The FDA has tested nearly 800 samples of various foods since 2019 to estimate PFAS dietary exposure. Currently, the FDA is speeding up testing by increasing lab capacity.
Data on PFAS in seafood is limited, but the FDA said it may be more prone to environmental PFAS contamination than other foods. Aside from canned clams from China, the FDA found no PFAS exposures likely to be unsafe. Some voluntary recalls have been initiated, and the FDA plans to test more imported and domestic bivalve mollusks to better understand PFAS in commercial seafood.
The FDA urged the seafood industry to watch for PFAS contamination and follow rules to ensure seafood safety. If a detectable PFAS level raises safety concerns, the FDA will work jointly with the producers to prevent the product from entering or remaining in the US market. The FDA will work with the food industry to enhance understanding of PFAS in seafood, including testing, sources and ways to reduce it. Moreover, the FDA offers help to laboratories to expand PFAS seafood testing.

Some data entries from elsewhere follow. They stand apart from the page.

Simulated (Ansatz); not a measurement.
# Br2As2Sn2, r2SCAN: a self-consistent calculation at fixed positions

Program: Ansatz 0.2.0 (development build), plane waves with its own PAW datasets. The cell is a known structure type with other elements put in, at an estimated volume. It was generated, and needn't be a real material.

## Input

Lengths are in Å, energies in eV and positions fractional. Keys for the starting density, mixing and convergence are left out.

To identify which PFAS to test in foods, the agency reviewed the scientific literature and prioritized those chemicals more present in foods and with available standards for accurate identification.
During the years, the FDA has broadened its testing methodology, expanding the number of PFAS included into its analysis (currently, 30 types of PFAS).
The FDA is also utilizing high-resolution mass spectrometry (HRMS) to identify additional PFAS types in foods beyond those currently tested, contributing to future targeted testing methods.
The agency is conducting research on PFAS absorption in plants and concentration differences between various plant parts in collaboration with state partners. This research is expected to help reduce PFAS exposure from food.